In re Johnson, BAP No. SC-93-2212-HJR. Bankruptcy No. 93-04467-B7.

Decision Date27 February 1995
Docket NumberBAP No. SC-93-2212-HJR. Bankruptcy No. 93-04467-B7.
Citation178 BR 216
PartiesIn re A.P. JOHNSON and R.N. Johnson, Debtors. A.P. JOHNSON and R.N. Johnson, Appellants, v. Harold S. TAXEL, Chapter 7 Trustee, Appellee.
CourtU.S. Bankruptcy Appellate Panel, Ninth Circuit

Charles A. Bird, San Diego, CA, for appellants.

Kevin J. Hoyt, San Diego, CA, for appellee.

Before HAGAN, JONES and RUSSELL, Bankruptcy Judges.

OPINION

ALFRED C. HAGAN, Bankruptcy Judge:

Chapter 7 debtors, Alan P. Johnson and R.N. Johnson (the "Debtors"), filed a motion seeking an order to the effect that certain payments due post-petition under an anticompetition covenant are not property of the bankruptcy estate. The bankruptcy court held the payments were property of the estate. The Debtors appeal.

Factual Background

Alan P. Johnson ("Johnson"), an ex-race car driver, was the sole shareholder of Alan Johnson Inc., a California corporation ("Johnson Corp"). Johnson Corp. held a franchise agreement with Porsche Cars North America, Inc. The dealership was located in San Diego, California.

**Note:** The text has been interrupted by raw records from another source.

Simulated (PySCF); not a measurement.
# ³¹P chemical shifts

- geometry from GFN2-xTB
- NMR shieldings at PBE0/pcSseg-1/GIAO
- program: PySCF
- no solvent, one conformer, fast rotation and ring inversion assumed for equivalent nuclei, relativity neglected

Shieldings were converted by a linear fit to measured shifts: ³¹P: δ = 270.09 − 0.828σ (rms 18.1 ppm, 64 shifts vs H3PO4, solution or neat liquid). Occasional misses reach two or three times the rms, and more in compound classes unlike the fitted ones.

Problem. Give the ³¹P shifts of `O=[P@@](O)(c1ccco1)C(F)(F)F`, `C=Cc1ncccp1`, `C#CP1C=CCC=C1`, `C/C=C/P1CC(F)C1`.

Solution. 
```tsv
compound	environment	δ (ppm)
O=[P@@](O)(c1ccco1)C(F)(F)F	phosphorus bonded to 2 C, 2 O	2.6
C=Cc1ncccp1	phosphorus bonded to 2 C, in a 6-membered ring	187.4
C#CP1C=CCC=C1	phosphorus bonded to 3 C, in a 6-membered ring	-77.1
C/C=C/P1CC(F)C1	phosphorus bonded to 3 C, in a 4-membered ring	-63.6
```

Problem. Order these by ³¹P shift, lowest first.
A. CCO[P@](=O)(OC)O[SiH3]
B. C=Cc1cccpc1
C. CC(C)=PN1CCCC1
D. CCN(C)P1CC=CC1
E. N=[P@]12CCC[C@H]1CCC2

On or about September 5, 1990, Johnson, Johnson Corp., Pioneer Centers of San Diego, Inc., a California corporation ("Pioneer Centers"), and Matthew J. Brewer ("Brewer"),1 entered into an "Agreement For Sale of Automobile Dealership Assets Together With Goodwill" (the "Agreement") whereby Pioneer Centers purchased the dealership from Johnson Corp.

The Agreement provided that as part of the sale of the dealership's good will, Johnson Corp. would not compete with Pioneer Centers. In addition the Agreement included Johnson's separate covenant not to compete with Pioneer Centers for a period of five years within a sixty mile radius of the dealership. Specifically Johnson agreed not to sell Porsches or to own an interest in or work for an entity which sells Porsches.

As consideration for Johnson's individual covenant not to compete, Pioneer Centers and Brewer agreed to pay Johnson $630,000 payable at the rate of $10,500.00 per month for a period of sixty (60) months. Payment may be accelerated upon: (1) any two successive late monthly payments; (2) the sale of more than 40% of Pioneer Center's stock or more than 50% of its assets; or (3) Brewer's death. Brewer and Pioneer Centers are required to make the payments even if Johnson dies before the payments are complete. Pioneer Centers and Brewer have the right to offset damages arising out of Johnson Corp.'s performance under the Agreement against the payments to Johnson.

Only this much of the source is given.